Among the respondents there was some debate about the value of the Museum's becoming more of a central "clearinghouse" for scientific information. Some thought the Museum was ideally suited to be such a repository, while others believed that such an effort would be redundant, and that basic science was more necessary.

    "Yes, it would be have collections of maps and data... they could figure out how to work together with other agencies to coordinate their efforts."

    "I cringe at the term (clearinghouse). There are already numerous agencies that compile information... we need basic research, especially on Southern California and Baja together that no one looks at today... and housing specimens."

Respondents also noted that the Museum needed to strike a balance between conducting science and doing education and outreach. As one person put it,

    "If you don't have the science, you don't have credibility. But if you only have science, then you are only an ivory tower, and you will have no public support."

Clearly, the more scientifically-oriented participants in the study wished for a slightly greater emphasis on science, while those closer to the "front lines" of public debate over conservation issues preferred a stronger emphasis on education of the public. Overall, though, all agreed that both were important to the future of the Museum.

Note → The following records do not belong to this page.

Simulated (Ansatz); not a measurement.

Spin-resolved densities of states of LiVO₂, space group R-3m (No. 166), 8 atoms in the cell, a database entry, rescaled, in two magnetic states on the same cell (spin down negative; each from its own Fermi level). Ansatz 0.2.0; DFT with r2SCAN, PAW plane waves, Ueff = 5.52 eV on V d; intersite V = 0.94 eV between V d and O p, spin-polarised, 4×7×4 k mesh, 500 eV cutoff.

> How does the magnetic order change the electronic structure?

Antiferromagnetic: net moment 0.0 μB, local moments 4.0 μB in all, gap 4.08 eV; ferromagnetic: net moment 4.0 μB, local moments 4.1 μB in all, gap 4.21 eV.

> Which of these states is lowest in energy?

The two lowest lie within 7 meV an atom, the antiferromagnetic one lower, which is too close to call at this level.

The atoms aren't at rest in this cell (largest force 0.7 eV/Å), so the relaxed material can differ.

There was general agreement among the conservationists and environmentalists concerning the key issue on which the San Diego Natural History Museum should focus: land use and growth; the implications of sprawl; and the need for open spaces.

    "We're ignoring it at our peril....We need to let people know that not everyone can live here."

    "Use research and science to get public support for the conservation of large areas of open space. Let them know that the cost is worth it."

    "Land use and growth... how we grow... that we have finite resources."

Respondents also believed it was important for the Museum to educate people generally about the importance of the region and our ability to make a difference in the future of our region.

    "Show that the future is in our hands... that it's not futile... how to keep our unique environmental identity, and that we have ways to preserve what's left. Give people hope."

    "Educate people as to the importance of the region so that they will vote to spend money on it."

It was clear that these respondents wanted the Museum to impress upon people the importance of conserving our land; helping them realize that we can make a difference; and imparting hope that even though much damage has been done, all is not lost.